On Broadway, you can’t throw an unusually opulent opening night party without people gossiping. Take the shindig for the musical “Bullets Over Broadway” after its April 10 opening: The rumor that night was that the event at Gotham’s Metropolitan Museum of Art cost $4 million.
That price tag is entirely unconfirmed, but it’s true the party was plenty glam, with opening nighters clinking champagne glasses at the Temple of Dendur or noshing on dim sum among classical statuary.
If Woody Allen was there, he was hard to spot. But director-choreographer Susan Stroman promised he’d be there when she addressed the crowd during the curtain call of the opening night perf. “We will see him soon at the party,” she said. “He’s probably warming up the dance floor.”
At the Met she reflected on working with two comedy greats, Mel Brooks (for the 2001 stage version of “The Producers”) and Allen. “Mel is big and loud, and Woody is shy and quiet and businesslike,” she said. “They’re very different. But equally brilliant.”
Zach Braff, making his Broadway debut in the show, found himself tasked with playing a lead role that seems like an obvious stand-in for Allen, and was played in the 1994 film by John Cusack.

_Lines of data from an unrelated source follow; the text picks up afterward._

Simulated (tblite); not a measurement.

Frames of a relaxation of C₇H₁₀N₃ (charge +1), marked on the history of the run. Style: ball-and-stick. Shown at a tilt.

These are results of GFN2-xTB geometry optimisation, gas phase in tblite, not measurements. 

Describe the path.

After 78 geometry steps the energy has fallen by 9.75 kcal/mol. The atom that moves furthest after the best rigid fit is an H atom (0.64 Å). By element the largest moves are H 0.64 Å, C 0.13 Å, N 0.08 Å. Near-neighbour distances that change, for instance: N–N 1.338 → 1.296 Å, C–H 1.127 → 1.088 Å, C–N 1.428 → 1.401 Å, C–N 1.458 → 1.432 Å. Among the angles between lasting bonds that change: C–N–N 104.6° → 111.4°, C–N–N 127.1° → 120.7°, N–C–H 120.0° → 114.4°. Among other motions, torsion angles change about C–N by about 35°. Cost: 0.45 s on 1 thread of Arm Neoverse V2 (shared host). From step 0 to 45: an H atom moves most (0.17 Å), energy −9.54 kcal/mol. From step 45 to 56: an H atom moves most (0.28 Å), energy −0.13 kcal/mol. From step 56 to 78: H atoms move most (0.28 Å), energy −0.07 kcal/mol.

He tried not to let either actor influence his performance — up to a point. “There are certain lines, certain jokes, you can’t say them without sounding like Woody Allen,” he said.
He’s loving being on Broadway. “It’s the most fun thing I’ve ever done,” he enthused. “I was a little kid, eight years old, looking up at musicals and going, ‘This is a job someone can have? God, please, can I do that?'” The actor-writer-director, whose pic “Wish I Was Here” bowed at Sundance, added that he’s open to making a movie musical someday.
Speaking of musicals: How’s that “Scrubs” tuner coming along, anyway?
“They’re doing it,” Braff said. “[‘Scrubs’ creator] Bill Lawrence wants my two cents, but I wouldn’t be in it. That’d be weird. It’d be like John Cusack doing my role in this.”